In those paragraphs, internationalism is presented as a secondary afterthought, or a byproduct of the struggle for socialism in one country. For the Communist Party leaders, it is nothing more than a nice idea to be promoted, rather than the axis around which all revolutionary policy is based.

For example, the CP document says:

International solidarity often plays an important role in helping workers and peoples fight and win battles for justice, peace, and freedom in their own countries.

Compare this to Lenins writing in April 1918, as the Russian Revolution was consolidating power: We shall achieve victory only together with all the workers of other countries, of the whole world...

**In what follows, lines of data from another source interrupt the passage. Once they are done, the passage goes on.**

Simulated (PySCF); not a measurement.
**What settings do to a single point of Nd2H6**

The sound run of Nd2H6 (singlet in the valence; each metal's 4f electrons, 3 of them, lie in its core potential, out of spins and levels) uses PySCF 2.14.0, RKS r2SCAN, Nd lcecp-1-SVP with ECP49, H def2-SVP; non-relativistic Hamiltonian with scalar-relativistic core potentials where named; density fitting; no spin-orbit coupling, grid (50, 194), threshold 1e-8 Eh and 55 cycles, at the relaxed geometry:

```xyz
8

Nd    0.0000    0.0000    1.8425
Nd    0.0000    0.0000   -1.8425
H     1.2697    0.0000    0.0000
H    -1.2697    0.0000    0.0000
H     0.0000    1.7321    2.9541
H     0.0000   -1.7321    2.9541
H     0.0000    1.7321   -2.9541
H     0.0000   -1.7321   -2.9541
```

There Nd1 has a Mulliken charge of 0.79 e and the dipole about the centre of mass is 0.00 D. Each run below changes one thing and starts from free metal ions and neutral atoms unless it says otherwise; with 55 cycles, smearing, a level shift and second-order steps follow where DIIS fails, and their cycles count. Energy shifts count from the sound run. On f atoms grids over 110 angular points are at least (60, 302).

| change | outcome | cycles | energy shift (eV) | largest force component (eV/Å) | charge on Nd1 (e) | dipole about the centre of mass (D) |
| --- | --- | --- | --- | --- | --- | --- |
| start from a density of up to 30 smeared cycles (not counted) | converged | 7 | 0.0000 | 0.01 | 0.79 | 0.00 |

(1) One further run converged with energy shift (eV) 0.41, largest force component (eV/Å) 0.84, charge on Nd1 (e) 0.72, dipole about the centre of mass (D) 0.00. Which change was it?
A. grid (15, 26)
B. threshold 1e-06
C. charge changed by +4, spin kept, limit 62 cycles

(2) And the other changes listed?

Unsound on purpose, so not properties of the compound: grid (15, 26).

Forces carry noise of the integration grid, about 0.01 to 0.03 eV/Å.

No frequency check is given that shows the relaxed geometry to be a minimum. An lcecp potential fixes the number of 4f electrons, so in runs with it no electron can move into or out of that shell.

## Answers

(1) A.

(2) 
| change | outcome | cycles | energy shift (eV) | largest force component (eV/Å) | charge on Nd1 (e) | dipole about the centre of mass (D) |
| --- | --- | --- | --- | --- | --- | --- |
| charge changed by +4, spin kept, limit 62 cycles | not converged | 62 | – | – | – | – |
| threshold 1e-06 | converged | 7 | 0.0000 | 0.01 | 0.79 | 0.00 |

For Lenin, internationalism was central. But for todays Communist Party leaders, internationalism is peripheral.

The document continues:

Socialisms values, principles, and aspirations can only be universal rather than purely local or national. In practice, however, this does not negate the primary, essential need to overthrow capitalism at the level where the capitalist class holds state power.

In other words, internationalism is a nice aspiration, but is of little practical consequence in the struggle for socialism.

Marx disagreed. He built the First International in the 1860s, which was an active revolutionary organisation with sections across Europe, which intervened in the English trade unions and the Paris Commune. The statutes of the International were guidelines for practical revolutionary work. In them Marx wrote: The emancipation of the workers is not a local, nor a national, but an international problem.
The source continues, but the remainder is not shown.